Simplest random walk for approximating Robin boundary value problems and ergodic limits of reflected diffusions

TL;DR

This paper introduces a simple numerical method for approximating reflected stochastic differential equations with first-order weak convergence, enabling efficient solutions to PDEs with Robin boundary conditions and computation of ergodic limits.

Contribution

It proposes a novel, easy-to-implement weak-sense numerical scheme for RSDEs, with proven convergence and applications to PDEs and ergodic limit computations.

Findings

Method achieves first-order weak convergence.

Effective for solving PDEs with Robin boundary conditions.

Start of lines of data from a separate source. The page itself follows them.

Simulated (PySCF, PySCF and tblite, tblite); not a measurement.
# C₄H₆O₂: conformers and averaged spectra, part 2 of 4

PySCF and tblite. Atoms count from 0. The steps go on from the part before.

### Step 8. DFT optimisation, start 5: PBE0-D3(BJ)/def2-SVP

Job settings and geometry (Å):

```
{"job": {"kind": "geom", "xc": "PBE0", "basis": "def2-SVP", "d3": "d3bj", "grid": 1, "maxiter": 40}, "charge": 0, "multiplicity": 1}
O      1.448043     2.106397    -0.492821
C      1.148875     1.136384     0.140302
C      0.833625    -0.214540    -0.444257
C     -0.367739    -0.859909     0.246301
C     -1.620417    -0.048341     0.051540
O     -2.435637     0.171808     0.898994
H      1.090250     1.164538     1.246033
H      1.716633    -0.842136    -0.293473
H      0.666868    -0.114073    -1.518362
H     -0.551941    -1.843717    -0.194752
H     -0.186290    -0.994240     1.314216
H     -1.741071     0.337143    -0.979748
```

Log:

Supports computation of ergodic limits inside and on domain boundaries.

Abstract

A simple-to-implement weak-sense numerical method to approximate reflected stochastic differential equations (RSDEs) is proposed and analysed. It is proved that the method has the first order of weak convergence. Together with the Monte Carlo technique, it can be used to numerically solve linear parabolic and elliptic PDEs with Robin boundary condition. One of the key results of this paper is the use of the proposed method for computing ergodic limits, i.e. expectations with respect to the invariant law of RSDEs, both inside a domain in $\mathbb{R}^{d}$ and on its boundary. This allows to efficiently sample from distributions with compact support. Both time-averaging and ensemble-averaging estimators are considered and analysed. A number of extensions are considered including a second-order weak approximation, the case of arbitrary oblique direction of reflection, and a new adaptive weak scheme to solve a Poisson PDE with Neumann boundary condition. The presented theoretical results are supported by several numerical experiments.